# What is the least amount of straight cuts that should be made to get squares from a rectangle?

The problem is as follows:

Rachel has a rectangular piece of cloth which measures $$2$$ meters large and $$0.2$$ meters wide. She is to use a guillotin which can only makes cuts of $$60$$ cm of maximum in length. Another constrain in this guillotin is that it can only cut one layer of this cloth. Using this information, how many straight cuts minimum can Rachel make in order to get from such fabric $$10$$ square pieces of $$20\,cm$$ from each side?.

The alternatives given in my book are as follows:

$$\begin{array}{ll} 1.&\textrm{3 cuts}\\ 2.&\textrm{1 cut}\\ 3.&\textrm{2 cuts}\\ 4.&\textrm{4 cuts}\\ \end{array}$$

I'm not sure how to solve this question regarding cuts. But I believe that a way to reduce the number of cuts will require to fold the piece. But in this case this seems not to be possible because there is a condition in the problem which is forbidding to do such approach.

My initial approach was to make the necessary cuts to make some sort of grid which could I guess reduce the number of cuts but 10 is not a perfect square. Therefore what sort of logic should be here?.

I've went in circles for long on this question so I will really appreciate someone could give me a hand with this.

Therefore what should be the way to go here?. Can someone help me here please?. I'm confused.

• I think the question allows folding, but a guillotin cut cannot be through multiple layers. – peterwhy Mar 3 at 2:28
• I brute forced a 4 cut solution. If this is the answer, there must be a proof as to why this is the minimum required. – Andrew Chin Mar 3 at 2:33

To cut the strip of cloth, it only takes 9 cuts of 20 cm, and each cut of the guillotin cuts through 60 cm at most, so at least 3 cuts are necessary.

Number the cuts $$1$$ to $$9$$ sequentially, and the resultant squares $$0$$ to $$9$$.

Align cut $$1$$ under the guillotin, then fold two right angled triangles on the strip around cuts $$2$$ and $$3$$ so that the strip goes back under the guillotin, and align cut $$4$$ under the guillotin next to cut $$1$$.

(Fold twice like (B) in this random image found in Google: )

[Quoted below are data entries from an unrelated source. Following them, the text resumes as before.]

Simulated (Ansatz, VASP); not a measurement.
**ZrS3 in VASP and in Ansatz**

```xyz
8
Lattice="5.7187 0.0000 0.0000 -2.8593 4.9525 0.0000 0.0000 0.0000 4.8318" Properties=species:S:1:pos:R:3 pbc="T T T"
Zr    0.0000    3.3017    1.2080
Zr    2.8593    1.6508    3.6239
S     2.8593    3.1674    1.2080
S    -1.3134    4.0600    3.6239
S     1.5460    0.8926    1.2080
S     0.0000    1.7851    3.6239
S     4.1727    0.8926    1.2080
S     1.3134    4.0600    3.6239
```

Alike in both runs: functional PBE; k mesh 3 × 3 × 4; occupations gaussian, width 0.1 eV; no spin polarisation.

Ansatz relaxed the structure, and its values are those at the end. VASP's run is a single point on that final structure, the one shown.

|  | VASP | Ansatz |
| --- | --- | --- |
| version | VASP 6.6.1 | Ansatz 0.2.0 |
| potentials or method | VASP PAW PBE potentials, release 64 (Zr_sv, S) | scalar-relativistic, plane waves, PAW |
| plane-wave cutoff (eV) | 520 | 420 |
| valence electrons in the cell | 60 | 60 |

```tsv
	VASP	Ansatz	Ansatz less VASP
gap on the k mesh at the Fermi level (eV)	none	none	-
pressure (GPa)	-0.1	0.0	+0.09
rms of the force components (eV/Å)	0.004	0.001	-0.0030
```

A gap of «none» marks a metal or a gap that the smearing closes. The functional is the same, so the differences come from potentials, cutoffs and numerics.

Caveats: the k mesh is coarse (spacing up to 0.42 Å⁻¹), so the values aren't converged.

Do the same thing to align cut $$7$$ under the guillotin. With cut $$1, 4, 7$$ all aligned side by side, one guillotin cut of 60 cm would do all the 3 20-cm cuts.

Now squares 1-3, squares 4-6, squares 7-9 are on separated pieces of cloth, and they can be aligned freely to make the remaining 6 cloth-cuts in 2 guillotin cuts.

The optimal answer is 3 guillotin cuts.